A Sermon Series on the Psalms and Grief

“We are always losing things,” I once heard a wise and seasoned pastor preach. Whether it means the loss of loved ones through death or divorce, jobs through layoffs or dismissals, hope through disappointments and discouragement, or opportunities to make amends, our journey through life is as much about loss as it is gain. Jesus himself assumed as much when he taught that if we want to gain life for eternity, we must be willing to lose along the way.

As I serve in congregational ministry I find that the bulk of my pastoral conversations center on the experience of loss, about the complexities and challenges that come with losing something or someone. One of my teachers even suggested that all pastoral counseling is grief counseling. I don’t dispute his axiom, as I’ve come to appreciate that grief is the God-given human response to all loss.

Typically people in the helping professions are oriented to the “stages of grief” as outlined in the Kübler-Ross/Kessler model: denial, anger, bargaining, depression, and acceptance. The rubric is a helpful consideration for pastoral reflection on loss. But the emotive experience in response to loss is much broader than these five descriptors. I’ve learned that for many these stages are neither consistently nor universally experienced. Grief is as unique as the person experiencing it.

Pastors do well to be both careful and empathic when addressing human response to our broken world while staying faithful to the words of life in Scripture that empower us to own and grow through our experience. Walking through the valley of the shadow of loss accompanied by a God who never leaves or forsakes us is the simplest yet most profound biblical truth I have come to embrace in my own journey through depressive grief.

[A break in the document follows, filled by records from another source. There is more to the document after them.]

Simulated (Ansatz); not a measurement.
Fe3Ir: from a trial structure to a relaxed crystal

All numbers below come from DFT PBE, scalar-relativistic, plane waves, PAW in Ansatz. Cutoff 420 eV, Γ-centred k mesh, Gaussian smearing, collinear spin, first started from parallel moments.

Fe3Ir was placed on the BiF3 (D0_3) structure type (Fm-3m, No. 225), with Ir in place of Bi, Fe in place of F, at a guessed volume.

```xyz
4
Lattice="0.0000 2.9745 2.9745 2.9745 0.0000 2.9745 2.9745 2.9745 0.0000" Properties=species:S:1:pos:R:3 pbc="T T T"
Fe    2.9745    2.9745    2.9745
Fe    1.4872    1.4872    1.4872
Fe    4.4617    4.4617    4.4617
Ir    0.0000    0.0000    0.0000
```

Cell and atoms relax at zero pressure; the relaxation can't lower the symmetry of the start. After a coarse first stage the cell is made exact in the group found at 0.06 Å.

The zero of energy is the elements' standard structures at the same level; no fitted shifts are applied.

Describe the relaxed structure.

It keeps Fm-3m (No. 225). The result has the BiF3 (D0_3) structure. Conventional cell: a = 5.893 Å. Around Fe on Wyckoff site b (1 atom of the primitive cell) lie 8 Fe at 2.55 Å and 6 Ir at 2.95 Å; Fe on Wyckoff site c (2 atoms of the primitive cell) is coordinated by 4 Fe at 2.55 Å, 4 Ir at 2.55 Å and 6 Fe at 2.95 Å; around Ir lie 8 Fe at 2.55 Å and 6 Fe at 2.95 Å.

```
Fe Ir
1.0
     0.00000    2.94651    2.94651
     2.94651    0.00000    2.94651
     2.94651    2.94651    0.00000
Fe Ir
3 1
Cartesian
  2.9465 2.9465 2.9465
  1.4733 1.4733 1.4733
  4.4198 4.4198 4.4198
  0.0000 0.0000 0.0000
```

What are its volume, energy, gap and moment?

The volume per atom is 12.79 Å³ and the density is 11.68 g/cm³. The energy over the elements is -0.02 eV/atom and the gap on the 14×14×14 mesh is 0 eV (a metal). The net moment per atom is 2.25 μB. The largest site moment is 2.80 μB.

Jesus entered our world in order to identify with every human experience and redeem each one fully. Consequently, God seeks to redeem our grief—but also provides it as a vehicle to bring us to the other side of the valley. In a recent interview, singer-songwriter Brian Doerksen said all humans emotions are rooted in our being, created in the image of God, and that the psalms are lifesaving and emotion-affirming for those otherwise made wordless by grief.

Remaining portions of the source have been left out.